Wednesday, July 21, 2010

How Ya Sleepin?

Here is a weird admission for you: yesterday, briefly, I looked at my baby girl not as a simple adorable and helpless little human being, but as something else. I saw her as a reason for me being awake when I didn't want to.
I don't need to tell you this is not a good thing. Children do not always behave perfectly. As they age they do all manner of regrettable things. It's my job as a father to take the broader view and always continue to support and encourage her to do the right thing and to do the best she can. In this case, "the best she can" is essentially zero since she's not even two weeks old.
I realized my error pretty quickly and felt the appropriate amount of internal remorse, but I thought this was a good thing to highlight because there will be infinitely more instances just like it, and I hope to view her fully as a (tiny) person when they happen, and not simply as a vehicle to whatever annoyance or discomfort she is causing me.

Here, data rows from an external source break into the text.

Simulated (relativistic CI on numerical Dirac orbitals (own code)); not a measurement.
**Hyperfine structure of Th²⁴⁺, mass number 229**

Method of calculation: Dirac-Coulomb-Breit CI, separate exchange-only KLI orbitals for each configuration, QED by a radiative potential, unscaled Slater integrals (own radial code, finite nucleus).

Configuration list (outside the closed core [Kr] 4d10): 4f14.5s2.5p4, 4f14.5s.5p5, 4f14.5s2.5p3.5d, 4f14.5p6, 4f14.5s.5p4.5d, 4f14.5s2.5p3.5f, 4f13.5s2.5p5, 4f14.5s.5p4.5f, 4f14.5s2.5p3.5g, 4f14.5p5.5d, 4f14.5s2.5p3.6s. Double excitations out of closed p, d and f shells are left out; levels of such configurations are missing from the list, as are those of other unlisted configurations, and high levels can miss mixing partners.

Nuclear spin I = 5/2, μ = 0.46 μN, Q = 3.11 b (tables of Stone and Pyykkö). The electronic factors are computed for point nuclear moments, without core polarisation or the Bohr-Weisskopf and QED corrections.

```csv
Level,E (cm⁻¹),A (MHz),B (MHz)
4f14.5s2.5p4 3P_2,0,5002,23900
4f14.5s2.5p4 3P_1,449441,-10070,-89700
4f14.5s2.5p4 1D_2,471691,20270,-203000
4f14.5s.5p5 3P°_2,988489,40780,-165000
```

Shifting gears, I'd like to say some more about sleep. Sleep, or my daily status with it, is far and away the number one topic for people when conversing with me. It's the first thing anyone mentions when finding out I've recently become a parent. It's even the first thing people talk about who see me regularly, like they need to have their constant updates. The subject's ubiquity has gotten so that I despise talking about it now. I remember the summer after graduating high school the first and often only thing anyone ever said to me was to ask about how I was excited to go off to college. Then last summer after getting married, every single person felt the need to generically ask how was married life. These questions are all in the same family as "So, what do you do?" The asker doesn't care the answer, he only asks because it lets him put a checkmark on his invisible social norms list.
The other thing about these constant sleep queries is the implicit assumption that my life has been turned upside down and that I'm walking around in some catatonic state of sleeplessness. Interestingly, it's the same for both former parents and the wholly uninitiated. Apparently, there is something in our culture that causes "new parent" to irrefutably equal "not getting enough sleep."
After first acknowledging that every situation is unique, let me shine a little light on this bit of accepted doctrine. New parents* do in fact sleep, and often several hours in one night. We of course average fewer hours post-baby than we did pre-baby, but I'm pretty sure for most parents the difference is much smaller than consensus would have you believe. I touched on this already, but the problem is really the inconsistency of the sleep. You might get only a couple hours one night or your six total hours might be split up into 4 or 5 segments of differing length. You might fall asleep at 9pm and wake at 1am, then only get 45 more minutes the rest of the night. Indeed, this can wear on you, but the important thing is that it's manageable. It's not like any of this ever comes as a surprise to a new parent: you have at least 8 or 9 months to get mentally prepared. And you adapt, because you have human instincts. Sara and I now can quickly recognize a window of sleeping opportunity and will pounce on it, even if it's still daylight outside or if it means sneaking in 45 minutes sitting upright on the couch in the room with no air conditioning.
The other key ingredient is that you are a new parent. This is an absurdly exciting time in your life. You are full of endorphins. In fact, you actually enjoy being awake at 3:30am because it means that you are at least looking at but more probably actually holding your baby child, which is really what it's all about. Whatever parenthood takes away from you, it gives back in another way, enough to more than compensate.
Think about it this way, in which scenario would your overall being be more "up": when you are getting a consistent 7-8 hours of sleep every day and doing basically the same thing in your life that you always have; or getting an interrupted and irregular 4 hours of sleep but you've also got a tiny beautiful baby at which you sare constantly involuntarily smiling?
Am I tired? In the traditional sense, yes I guess maybe I am. But I've also got such a huge infusion of energy and general happiness that the question seems hardly relevant.

*Assume all of this discussion is concerning only dual-parent households. I really have no idea how single parents would manage at the beginning of a baby's life.